The United States government did not have to stand idly by while the nation’s industrial base was disassembled. It could have preserved and promoted key industries and supply networks by creating favorable credit policies, tax incentives, local content rules, and tariffs to punish currency manipulation from countries like China. For that matter, the U.S. could have created more flexible trade rules when it helped to craft the World Trade Organization.

There was considerable support, particularly within the Democratic Party, for these kinds of policies—yet no such policy was ever put into place, for trade divides the Democrats more than any other issue. The division is peculiar: It splits Democratic presidents into two people, the candidate and the elected official.

In 2008, candidate Barack Obama, campaigning in Ohio, vowed: “I voted against CAFTA [the Central American Free Trade Agreement], never supported NAFTA [the North American Free Trade Agreement], and will not support NAFTA–style trade agreements in the future. While NAFTA gave broad rights to investors, it paid only lip service to the rights of labor and the importance of environmental protection.”

Now the Obama administration has won Congress’s support for trade deals with South Korea, Colombia, and Panama that are difficult to distinguish from CAFTA and NAFTA (though a provision in the Korean deal increases the number of American-assembled cars that can be sold there). In addition, the administration is hosting talks intended to promote a trans-Pacific partnership in trade with a variety of countries on both sides of the Pacific.

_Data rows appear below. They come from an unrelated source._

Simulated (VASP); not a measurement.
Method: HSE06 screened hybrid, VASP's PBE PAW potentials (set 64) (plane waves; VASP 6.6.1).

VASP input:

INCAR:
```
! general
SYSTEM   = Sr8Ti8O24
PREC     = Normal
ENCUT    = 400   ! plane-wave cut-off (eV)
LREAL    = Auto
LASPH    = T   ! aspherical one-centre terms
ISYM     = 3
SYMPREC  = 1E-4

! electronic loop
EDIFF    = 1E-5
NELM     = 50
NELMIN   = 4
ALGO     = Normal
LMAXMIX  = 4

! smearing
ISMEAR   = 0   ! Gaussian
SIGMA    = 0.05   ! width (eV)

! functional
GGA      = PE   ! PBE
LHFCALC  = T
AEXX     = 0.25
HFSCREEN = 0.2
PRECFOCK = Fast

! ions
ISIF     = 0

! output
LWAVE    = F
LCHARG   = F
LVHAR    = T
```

By reversing himself on trade, the president is following the example set by Bill Clinton. Clinton, too, sounded like a trade hawk in his 1992 campaign, in which he promised to crack down on unfair Japanese trade practices. By the end of his two terms, however, he was boasting of his record in passing NAFTA and legislation granting permanent normalized trade status to China.

In a January 2000 piece titled “Expanding Trade, Projecting Values: Why I’ll Fight to Make China’s Trade Status Permanent” that was published in The New Democrat, the newsletter of the Democratic Leadership Council, Clinton asserted that establishing normalized trade relations with China would boost American exports there and that increased trade would foster China’s democratization: “We want a prosperous China open to American exports; whose people have access to ideas and information; and that upholds the rule of law at home and plays by global rules of the road on everything from nuclear non–proliferation to human rights to trade. … It will open a growing market to American workers, farmers, and businesses. And more than any other step we can take right now, it will encourage China to choose reform, openness, and integration with the world.”

None of Clinton’s confident predictions have been borne out.

China remains a repressive authoritarian state engaged in dealings with abusive regimes around the world. In the first decade of the 21st century, the proportion of industrial production undertaken by state-controlled companies grew instead of shrinking. The flood of American exports to the China market never materialized. Instead, the flood of Chinese imports swelled. The U.S. trade deficit between 1976 and 2010 added up to more than $7 trillion; of that, more than 70 percent was accumulated after 2000. In 2006, just before the crash that began the Great Recession, the U.S. trade deficit had grown to 6 percent of U.S. gross domestic product (GDP). Between 1998 and 2008, the U.S. merchandise trade deficit with China alone rose 470 percent.